15.09.2009Interview"I Tried to Find Another Way of Expressing Myself"Mr. Al-Maaly, is the Al-Kamel publishing house an import from an Arab country, or did you first establish it in Germany?
Khalid Al-Maaly: I formed the company in Cologne in 1983. But I have to add that I had no experience of the publishing business - editing, proofreading, typesetting, making books, etc. All I had was a modest level of experience as a writer and journalist. My first published works date back to 1974, and I brought out my first volume of poetry in 1978, in Baghdad.
Why does Germany need an Arabic publishing house?

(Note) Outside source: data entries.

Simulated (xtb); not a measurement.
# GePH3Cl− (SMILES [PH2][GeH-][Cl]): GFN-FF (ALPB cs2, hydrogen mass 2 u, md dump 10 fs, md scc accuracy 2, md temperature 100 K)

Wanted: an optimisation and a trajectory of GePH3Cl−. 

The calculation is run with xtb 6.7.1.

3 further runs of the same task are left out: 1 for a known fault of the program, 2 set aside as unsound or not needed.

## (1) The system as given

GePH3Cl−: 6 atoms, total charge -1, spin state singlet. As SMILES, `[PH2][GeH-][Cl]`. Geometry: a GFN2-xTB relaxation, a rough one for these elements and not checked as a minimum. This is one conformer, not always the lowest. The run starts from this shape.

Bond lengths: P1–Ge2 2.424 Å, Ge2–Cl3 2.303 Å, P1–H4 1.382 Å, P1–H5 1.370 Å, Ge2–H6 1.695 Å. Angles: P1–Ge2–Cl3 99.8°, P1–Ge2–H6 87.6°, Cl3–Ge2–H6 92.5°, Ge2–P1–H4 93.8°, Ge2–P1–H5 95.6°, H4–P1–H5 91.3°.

Khalid Al-Maaly, Foto: privat Al-Maaly: I didn't form the company for Germany's sake, but simply because I suddenly found myself living here. Then came the war of 1982, the Israeli invasion of Lebanon. That was the deciding factor for me; after this invasion, we - the young generation of Arabic writers - seemed no longer to have any prospect of publishing our work in the Arab countries. At that time, I just wanted to bring out the texts and poems that I'd written myself, as well as a few Arabic books that can't normally be published, both classics and modern works. So in 1983, I started up, with one little Arabic typewriter.
But Lebanon wasn't the only country producing books at that time; surely you could have published your books in some other Arab country?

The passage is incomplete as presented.